‘Tis the season for big beautiful pumpkins! October is the perfect month for visiting pumpkin patches and choosing the perfect orange symbol for the Fall season. If you can’t make it to a pumpkin patch many local markets have them all out for display for you to choose. Picking out a pumpkin, whether it be at a patch or at a market, is a memorable event for young children. As parents we have can use this annual event to support overall learning. Children can experience the wonders of pumpkins while we facilitate development in all domains. Here are a few ways to highlight learning with pumpkins:
Selecting the pumpkin:
- Talk about the different colors, shapes, sizes.
- Focus on small details like where the pumpkin rested on its side in the pumpkin patch. Is the stem spiky or smooth? Is the outer skin bumpy, soft, rough, etc?
- Guess the weight of the pumpkin.
- How many friends does it take to carry it?
Before carving the pumpkin:
- Talk about safety before carving. What kinds of tools or utensils are needed? Who is in charge of which items and who needs support or guidance.

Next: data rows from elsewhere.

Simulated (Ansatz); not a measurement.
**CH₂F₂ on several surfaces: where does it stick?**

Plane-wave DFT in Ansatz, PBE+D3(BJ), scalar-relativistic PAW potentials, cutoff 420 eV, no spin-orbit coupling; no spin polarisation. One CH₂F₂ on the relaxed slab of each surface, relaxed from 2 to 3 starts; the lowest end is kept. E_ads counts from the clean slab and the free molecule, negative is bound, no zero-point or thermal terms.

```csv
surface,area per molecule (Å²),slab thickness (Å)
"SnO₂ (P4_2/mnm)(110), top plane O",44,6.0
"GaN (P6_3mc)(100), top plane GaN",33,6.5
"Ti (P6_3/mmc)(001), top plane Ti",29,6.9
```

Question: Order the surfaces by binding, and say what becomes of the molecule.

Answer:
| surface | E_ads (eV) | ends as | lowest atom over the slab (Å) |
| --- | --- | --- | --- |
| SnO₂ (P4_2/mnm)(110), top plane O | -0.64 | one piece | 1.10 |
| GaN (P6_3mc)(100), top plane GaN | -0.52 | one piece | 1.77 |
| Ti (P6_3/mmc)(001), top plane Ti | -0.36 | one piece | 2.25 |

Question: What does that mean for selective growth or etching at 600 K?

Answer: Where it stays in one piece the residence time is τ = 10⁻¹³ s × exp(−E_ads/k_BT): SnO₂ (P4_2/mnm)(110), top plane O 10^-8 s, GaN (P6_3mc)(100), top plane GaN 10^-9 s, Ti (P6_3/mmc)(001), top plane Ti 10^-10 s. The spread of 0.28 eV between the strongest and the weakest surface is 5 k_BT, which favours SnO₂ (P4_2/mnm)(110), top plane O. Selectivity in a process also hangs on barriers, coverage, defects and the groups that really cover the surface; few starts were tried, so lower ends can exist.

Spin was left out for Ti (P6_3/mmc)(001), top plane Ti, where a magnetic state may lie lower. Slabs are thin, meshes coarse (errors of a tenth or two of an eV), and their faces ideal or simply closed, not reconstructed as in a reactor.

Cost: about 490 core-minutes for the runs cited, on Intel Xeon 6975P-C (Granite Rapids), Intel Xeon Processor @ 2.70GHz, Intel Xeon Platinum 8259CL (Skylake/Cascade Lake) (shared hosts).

- Discuss ideas for how to carve it. There are many design ideas that you can search for online.
- Guess how many seeds are inside. Make a chart to see who guesses the number closest to the actual number of seeds.
- How might it feel like on the inside of the pumpkin versus the outside?
- Instead of carving, talk about ideas for painting or coloring the pumpkin. Washi tape is wonderful for decorating pumpkins if you have a little bit of anxiety around the gooeyness of pumpkins.
- Use a variety of descriptive words as you work together. . .words like gooey, sticky, cold, slimy, slippery, sharp, stringy, scrapey, stinky, hollow, thick skinned, pokey, yummy, shiney, etc.
- Bake the seeds!
- What kinds of sounds do you hear as you scrape out the pumpkin or cut the skin?
- Practice fine motor skills by tracing on the pumpkin and using small pumpkin carving saws (if appropriate for your child’s small hands).
- Talk about fire safety with ideas for how to light it up. Are you going to use candles or small LED lights?
- Take a moment to stand back and admire the finished pumpkin. Have a conversation with your child about which part of the process you are most proud of, which part was the slimiest, is there anything else we should add to the pumpkin, what part would we like to change for next year, what do you think neighbors might notice first about the pumpkin, etc.